'Making A Murderer' Leaves People Wanting To Help

Our country is in the grips of a fascination with true crime stories. Kickstarted by Sarah Koenig and the excellent first season of her podcast Serial, and then perpetuated by the acclaimed HBO docu-series The Jinx, this is a phenomenon that's only gaining steam with the release of Netflix's Making A Murderer , which delves deep inside the knotty case of Steven Avery, a Wisconsin man convicted of murder in 2005 (after previously being wrongfully convicted of a rape charge). Interestingly, part of that fascination we have for these true crime stories often extends to an impulse to help their subjects. This certainly holds true for Netflix's foray into the genre: People want to help Steven Avery after watching Making A Murderer — and they're finding ways to do it, too.

We've seen this reaction before. In 2004, French filmmaker Jean-Xavier de Lestrade made an eight-episode miniseries called The Staircase, about the murder trial of Michael Peterson, who had been convicted a year earlier of the murder of his wife, Kathleen. The miniseries was a huge success, winning the Peabody Award and stoking interest in the case. In 2011, Peterson was granted a new trial after a Superior Court judge determined that key witness Duane Deaver had given "materially misleading" and "deliberately false" testimony during the original hearing. Meanwhile, according to ABC News, Deaver's lawyer Philip Isley, said: "We respectfully disagree with Judge Hudson's beliefs about our client, Duane Deaver. Our client did not perjure himself or mislead the jury in the original Peterson trial, in any way." Still, Peterson was released on bond and is currently awaiting his second time in court.

It's unclear how much of an impact The Staircase had on Peterson's case, and whether or not he would have been granted a second trial without the publicity the award-winning miniseries generated on his behalf. Less ambiguous, though, is the seeming impact of public response on the case of Adnan Syed, the subject of Season 1 of Serial. Although the young man was convicted in 2000 of the murder of his ex-girlfriend Hae Min Lee, his application for leave to appeal on the grounds of ineffective counsel was finally granted in February of 2015, just seven short weeks after the record-breaking podcast had finished airing. (It became the fastest podcast in history to reach 5 million downloads on iTunes.) Two months after Syed's application was approved, Serial would go on to win the Peabody Award, like The Staircase before it.

The podcast not only drew rave reviews, but also inspired a rabid cult following, including Redditors who dedicated themselves to picking apart every detail of the case, websites that wrote detailed recaps of every episode, and even people who produced their own podcasts in response to Serial — like the Undisclosed podcast.

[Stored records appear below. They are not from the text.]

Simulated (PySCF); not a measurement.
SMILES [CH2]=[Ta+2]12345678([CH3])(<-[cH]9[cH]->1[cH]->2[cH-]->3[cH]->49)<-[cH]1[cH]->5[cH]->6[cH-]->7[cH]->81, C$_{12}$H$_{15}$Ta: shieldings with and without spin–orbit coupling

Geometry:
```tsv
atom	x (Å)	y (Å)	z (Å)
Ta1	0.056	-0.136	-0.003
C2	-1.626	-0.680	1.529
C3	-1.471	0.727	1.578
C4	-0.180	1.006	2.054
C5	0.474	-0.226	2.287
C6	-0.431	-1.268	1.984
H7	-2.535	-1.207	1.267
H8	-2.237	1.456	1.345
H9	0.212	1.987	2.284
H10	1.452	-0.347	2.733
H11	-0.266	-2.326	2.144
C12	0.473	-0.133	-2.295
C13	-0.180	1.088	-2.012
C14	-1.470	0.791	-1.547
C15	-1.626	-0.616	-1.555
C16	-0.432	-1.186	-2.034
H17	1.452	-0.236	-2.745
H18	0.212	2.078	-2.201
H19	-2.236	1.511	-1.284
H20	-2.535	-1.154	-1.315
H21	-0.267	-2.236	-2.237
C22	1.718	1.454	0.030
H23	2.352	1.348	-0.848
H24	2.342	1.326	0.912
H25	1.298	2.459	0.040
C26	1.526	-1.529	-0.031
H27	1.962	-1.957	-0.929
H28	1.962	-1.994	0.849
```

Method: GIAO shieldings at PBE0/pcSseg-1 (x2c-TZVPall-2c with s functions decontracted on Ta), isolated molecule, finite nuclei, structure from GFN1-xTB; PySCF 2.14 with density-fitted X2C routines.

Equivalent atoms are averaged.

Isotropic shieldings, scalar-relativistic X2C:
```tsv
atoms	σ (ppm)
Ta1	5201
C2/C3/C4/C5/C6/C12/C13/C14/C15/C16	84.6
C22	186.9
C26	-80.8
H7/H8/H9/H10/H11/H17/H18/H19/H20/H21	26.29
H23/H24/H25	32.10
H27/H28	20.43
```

The reaction to Making A Murderer, which just premiered on Netflix this past Friday, hasn't quite reached that fever pitch yet... but if reactions on Twitter are any indication, they probably will soon. Here's just a very, very small sampling of some of the furious reactions this new miniseries has been provoking in the public over the weekend:

Some of the show's fans have transitioned from simply venting emotions to taking action, circulating a petition to "Investigate and pardon the Averys in Wisconsin and punish the corrupt officials who railroaded these innocent men"...

...or launching a Go Fund Me for Steven's nephew Brendan Dassey, who was also convicted of being a party to first-degree intentional homicide. Although the campaign has since been removed, likely due to Go Fund Me's rules about not hosting pages for "the defense or support of anyone alleged to be involved in criminal activity."

Vulture TV critic Margaret Lyons also spoke to this sentiment in her review of Making A Murderer :

I don't know what happens after documentary like this, the kind of social response we should aspire to. Making captures and engenders the tension between wanting to run into the streets and scream — who could hear these wails and do nothing? — and knowing that louder people already did and their cries went unheard, or worse, were heard and ignored.

And, after Making a Murderer, it seems like the Twitterverse, at least, won't let their cries go unheard this time.